17 March 2016

European Vacation

This blawg's only feline friend the IPKat notes two European matters of interest to authors everywhere. Any American author who is writing anything other than ephemeral, pure-local-interest material but denies that anything going on in Europe — and especially European legal disputes — has any meaning for this side of the Pond is either stupid or a doctrinaire isolationist... if, that is, there's a difference. After all, Europe essentially forced the 1976 Copyright Act upon us!

First, there's a fascinating decision that may founder on Winston Churchill's lament: That the Brits and the Yanks are a common people separated by a common language, in this instance the term "moral prejudice." The Court of Justice of the European Union (the EU's equivalent of the Supreme Court, albeit with somewhat less authority to restrain unruly national courts than our Supreme Court has over state courts... and, more to the point, no federal courts of appeals beneath it to refine the record and the reasoning) has just today held that:

However, as is apparent from paragraph 20 of the present judgment, setting the amount of damages due as a lump sum on the basis of hypothetical royalties alone covers only the material damage suffered by the intellectual property rightholder concerned; consequently, for the purposes of providing compensation in full, that rightholder must be able to seek, in addition to the damages thus calculated, compensation for any moral prejudice which he has suffered.

Liffers v. Producciones Mandarina SL, No. C–99/15 (CJEU 17 Mar 2016) ¶ 26.

What the heck is "compensation for any moral prejudice which he has suffered"? Well might you ask — it's not at all clear. Indeed, it's arguably and primarily a trademark — not copyright — concern, specifically related to the morass of tarnishment and disparagement. It's somewhat akin to the "author's right of integrity" (not a part of our copyright law except for visual fine arts under 17 U.S.C. § 106A, and even then not an independent right), but not exactly. "Moral prejudice" also includes damage to the author's ability to benefit — artistically and commercially — from his/her (it is restricted to natural persons, and I don't have a good grammatical solution for transgender/nongendered identification of natural persons that doesn't ambiguously include entities and organizations)1 rights to both further license the underlying work and to create derivative works. And that's the distinction that matters here.

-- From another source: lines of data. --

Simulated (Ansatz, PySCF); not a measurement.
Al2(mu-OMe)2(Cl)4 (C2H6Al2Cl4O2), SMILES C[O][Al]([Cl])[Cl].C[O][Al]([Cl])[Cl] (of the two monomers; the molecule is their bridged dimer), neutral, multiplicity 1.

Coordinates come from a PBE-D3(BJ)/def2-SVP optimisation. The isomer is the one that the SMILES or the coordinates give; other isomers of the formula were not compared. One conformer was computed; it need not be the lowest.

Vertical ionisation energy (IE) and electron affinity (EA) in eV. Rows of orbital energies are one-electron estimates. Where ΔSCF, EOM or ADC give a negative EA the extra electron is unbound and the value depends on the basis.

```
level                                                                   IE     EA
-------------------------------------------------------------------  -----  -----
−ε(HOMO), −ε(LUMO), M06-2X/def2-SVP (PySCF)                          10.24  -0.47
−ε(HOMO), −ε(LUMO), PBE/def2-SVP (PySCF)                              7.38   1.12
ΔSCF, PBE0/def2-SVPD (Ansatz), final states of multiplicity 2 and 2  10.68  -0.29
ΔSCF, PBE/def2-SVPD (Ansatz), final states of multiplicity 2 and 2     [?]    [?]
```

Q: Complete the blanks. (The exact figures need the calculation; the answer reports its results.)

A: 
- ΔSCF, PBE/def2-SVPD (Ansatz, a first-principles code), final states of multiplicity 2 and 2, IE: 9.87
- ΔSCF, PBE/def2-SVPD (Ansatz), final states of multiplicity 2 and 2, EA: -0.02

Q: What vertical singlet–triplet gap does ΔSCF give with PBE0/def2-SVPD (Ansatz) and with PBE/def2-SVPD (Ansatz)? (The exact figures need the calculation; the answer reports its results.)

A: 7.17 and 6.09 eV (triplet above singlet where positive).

What the CJEU appears to be saying is that a copyright infringement remedy may — and perhaps must — consider the damage to both direct and indirect continuation activities, perhaps well beyond the specific illustration in Liffers of "actual damages for infringement of x" plus "hypothetical damages of a license fee of y." One illustration is the notorious "Dr Juice" parody (sorry, Ninth Circuit, you were wrong: It is a parody under the literary analysis, and is fair use). Under Liffers' reasoning, the remedy would also need to include consideration of harm to the Dr Seuss brand resulting from the "Dr Juice" parody, and more particularly any commercial or artistic restrictions that might have placed on the late Mr Geisel's personal ability to create and commercially exploit further derivative works based on The Cat in the Hat and further license — or properly license to the "infringers" — that work itself (had he not already been deceased). This is an interesting conundrum... at least to IP nerds and civil procedure geeks.

On the piracy front, the Advocate General (somewhat similar to our Solicitor General) thinks that free wi-fi providers whose services are used to download pirate copies aren't liable to the copyright holder, but can be enjoined from future enablement. I have more than a modicum of experience in this area. The Advocate General is trying to give both sides half a loaf. On the one hand, there are bad actors out there; there's no reason whatsoever that I should be able to walk into Starbucks and use its relatively anonymous2 wi-fi services to connect not to the latest Drumpf outrages, but The Pir4t3 B4y to download a crappy cell-phone-camera capture of Zootopia. But it's also not entirely reasonable to expect Starbucks to filter even ardent and outright piracy without specific prior notice, and in this instance validated by a judicial order and not mere assertion.

On the third tentacle, "entirely reasonable" is not the standard here: Not for free speech (especially in Europe!),3 not for internet access, not for commercial internet services, not for copyright holders. And we're going to leave aside some of the practicality issues, such as "How does one expect a free wi-fi provider to deal with changing addresses, let alone torrents and Tor and even darker access systems?"


  1. And this is the best solution I have for necessary, but excessive, parentheticals. Not a very good solution for a blawg, where I can't easily ensure that there's an easy way to see everything at once...
  2. If one takes even moderate precautions, such as using a free VPN while sipping that fourth extra-large, two-extra-shots mocha of the morning, that are utterly necessary to avoid hacker intrusions and other security vulnerabilities.
  3. Noted principally for unfunny irony: But for the US government's disclaimer of copyright in its official works — which is not the case in Europe at all — this reasoning could be used to prevent access to WikiLeaks and Snowdenization. It also undermines the reasoning in Nation Enters. for that particular context, but that's for another time, and another fifty to sixty footnotes.